Ayesha Siddiqi joined the department as a Lecturer in Human Geography in February 2016. Her research focuses on climatic disasters and their interaction with politics, security and development. With an interdisciplinary background, her core research interests are around the study of political space in the aftermath of large scale climatic disasters.
Her PhD was funded by the AXA Research Fund and was based on ethnographic fieldwork conducted in three post-disaster districts in southern Pakistan. It explored questions around the impact of large-scale flooding on state-citizen relations, Islamist mobilisation and an emerging social contract in the region. Ayesha’s more recent work is examining the intersection of disasters and conflict in southern Philippines. Her work uses approaches from geography, anthropology and politics to interrogate the ways in which disasters are politically and socially constructed and what this means for transformative change on the ground.

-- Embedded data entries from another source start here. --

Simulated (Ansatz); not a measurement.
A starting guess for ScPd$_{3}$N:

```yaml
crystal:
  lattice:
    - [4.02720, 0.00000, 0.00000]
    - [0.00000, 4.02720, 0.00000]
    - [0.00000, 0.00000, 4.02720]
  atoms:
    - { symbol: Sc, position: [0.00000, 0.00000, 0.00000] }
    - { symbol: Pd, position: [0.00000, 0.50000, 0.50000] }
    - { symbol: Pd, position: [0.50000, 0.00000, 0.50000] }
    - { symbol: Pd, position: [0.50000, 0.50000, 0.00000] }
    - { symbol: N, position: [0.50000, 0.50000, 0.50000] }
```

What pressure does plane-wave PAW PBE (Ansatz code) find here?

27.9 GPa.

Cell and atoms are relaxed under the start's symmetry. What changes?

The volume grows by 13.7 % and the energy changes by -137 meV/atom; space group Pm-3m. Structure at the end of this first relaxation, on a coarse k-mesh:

Since beginning work in this area of climate change and disasters in 2008, Ayesha has published, taught and provided a range of consultancy services in this area. She has worked as a consultant contracted by DFID to provide support on the Pilot Programme for Climate Resilience (PPCR) in Tajikistan, has provided support on a UNEP project on climate change and conflict in Darfur and most recently also on a UNISDR study examining pathways for transformation after disasters. She is also an experienced lecturer in this area, having used a range of pedagogical approaches in her teaching inside and outside the classroom.